Hello from Devon, Uk. Newish to crypto but up and running with my ledger and staking on Cardano. I have seen stakepools donating to chairty and other charity funding projects across the cryptosphere but I am more interested in how tokenomics and the blockchain tech can actually be used to replace charities in delivering what ‘investers’ deem to be work of value that traditionally would be carried out by a charity (and at the same time get a return). Any pointers, links to potential projects on Cardano or elsewhere would be great. Looking forward to being part of the community.
Welcome to the community Myles!
Have you tried googling “charity tokens”? I see lots of projects.
And you can filter charity tokens here to compare activity.
Good luck!
Hit us back if you find anything amazing .
Thanks @rin9s!
I have indeed looked at many “charity tokens”. I may be missing something but they mostly seem to be a continuation of the model where the token companies effectively contribute a portion of profits/token sales to existing charities working within a particular sector. Similar to any other charitable donation really. All good I guess, but I was hoping there could be a more direct way to use the blockchain. The most interesting solution I have found so far would be for an organisation to run a stakepool (cutting out the middle man) where people staking believes in the project enough to support with some profits attributed to its core “charitable work”. This leads me to these questions: How can a small organisation without the technical skills run a stakepool? How can trust in the project actually be demonstrated enough for people to stake? Could a governance coin with clever tokenomics (e.g where the receiver of that charitable work mints coins/nfts) help introduce that trust. I hope that makes more sense, I’m looking for those projects with funky tokenomics that directly links end users of the charitable work with people wanting to support it. Thanks for the welcome.
I hear you. Good hunting.
Hey Myles
A very interesting question and one which I think has huge potential.

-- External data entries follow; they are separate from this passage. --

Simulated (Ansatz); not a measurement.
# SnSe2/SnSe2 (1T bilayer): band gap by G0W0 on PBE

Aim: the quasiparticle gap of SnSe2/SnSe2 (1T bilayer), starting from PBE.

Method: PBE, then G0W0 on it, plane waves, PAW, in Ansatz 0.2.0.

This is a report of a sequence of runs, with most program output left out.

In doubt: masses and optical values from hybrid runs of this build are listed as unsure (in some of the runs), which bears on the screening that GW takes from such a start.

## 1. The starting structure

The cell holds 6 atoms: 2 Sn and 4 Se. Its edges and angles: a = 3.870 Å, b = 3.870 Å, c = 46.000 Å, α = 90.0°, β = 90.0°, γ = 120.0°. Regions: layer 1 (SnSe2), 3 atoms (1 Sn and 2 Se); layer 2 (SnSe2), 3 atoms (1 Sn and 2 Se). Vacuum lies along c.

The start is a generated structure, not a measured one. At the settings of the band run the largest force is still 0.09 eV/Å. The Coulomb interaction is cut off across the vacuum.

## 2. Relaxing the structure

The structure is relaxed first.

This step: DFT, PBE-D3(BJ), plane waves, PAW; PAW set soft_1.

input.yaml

We envisage the line between Impact Investment and Charity blurring as charities are being driven more and more to be “sustainable”. In effect, this means that measurement of the delivery of a charity and the measurement of Impact - particularly with regard to the UN SDG’s is going to get closer and closer. Transparent, cost-effective and immutable systems are required to do this.
Our objective is to build a Cardano based platform that enables both in the most cost effective and transparent manner.
We have started with a direct and practical use case in the Impact sector (more innovative than charity ironically!) - affordable housing in Africa - as the means to begin this process.
We have applied for Catalyst Funding - Fund 5 - Grow Africa Grow Cardano - the project is called Introducing Empowa.
https://cardano.ideascale.com/a/dtd/Introducing-Empowa/352666-48088
Our objective is to build a platform focused on using property and affordable housing as a means to economically empower Africa but bearing these issues in mind.
Please check it out, as well as the White Paper on our website - empowa.io - and feel free to contribute. This kind of project needs all the energy, resource and mind power that it can get!
Hope to chat.
Thanks for the reply. I agree with you regarding impact investment and charity blurring in the future and the need for more transparent, immutable systems to increase trust in impact investments. Thanks also for the link to your project. It appears at first glance to be exactly the type of project I was looking to see examples of. I will happily vote for it and follow the project going forward. I wish you all the best with it.
Many thanks for that Myles!
If you can share as far and wide as possible to all your Whale mates - that too would be much appreciated!
Not sure what you do - but we are also seeking to build the Empowa community - so please feel free to join our Telegram Channel: Telegram: Contact @empowa_io We will not bombard you.
Hey Myles, I’m a long time software developer trying to learn Cardano so I can build something that sounds very similar to what you are describing. It’s kinda of a gamification take on donating with increasingly rare nfts minted based on donation amount over time. I’ve got the whole thing speced out but I’m a long way away from delivering anything, really just getting started on it. Would love to hear your ideas about exactly what you think would make something in this space compelling.
Hey @j1z00, I wish you good luck with your project. Sounds interesting. In answer to your question, for me, to be compelling in this space a project needs to do more than just raise money (whether or not it is for a charitable cause or not). I would hope it would engage both the impact investor (or donator) and/or the end-user with more interaction. It should be clear where funds were raised, what the intention of those funds are and what impact (also verified on the blockchain) they had. It should be bidirectional, where the real world conditions and impacts affect the project on the blockchain. If NFTs are used as a mechanism of engagement or raising funds, I think they would need more complexity than just minting/selling. For example, incentives to trade/rent, knock-on fees of transactions etc. It would also be compelling if the NFT’s were directly related to the subject to the impact investment or donation, again to increase that engagement. The gamification could create that engagement very powerfully especially if leveraged by a kind of ‘guild’ rival mentality that increases which perhaps could lead to greater longevity of the project. Any project in this space will be more compelling if it elevates trust in any way compared to traditional charity models, a huge and complex subject but the blockchain provides so many opportunities especially for causes that were once perceived to be too complex or too much distrust was inherent in the data verification or the process. I could waffle on… Just my initial thoughts. Cheers!
Wow @Myles you bring up a lot of good points. I lot to think about there, but yeah I like the link-up between the donator and the end-user. That could be really cool and that’s what it’s all about at the end of the day right. Connections. Good stuff man.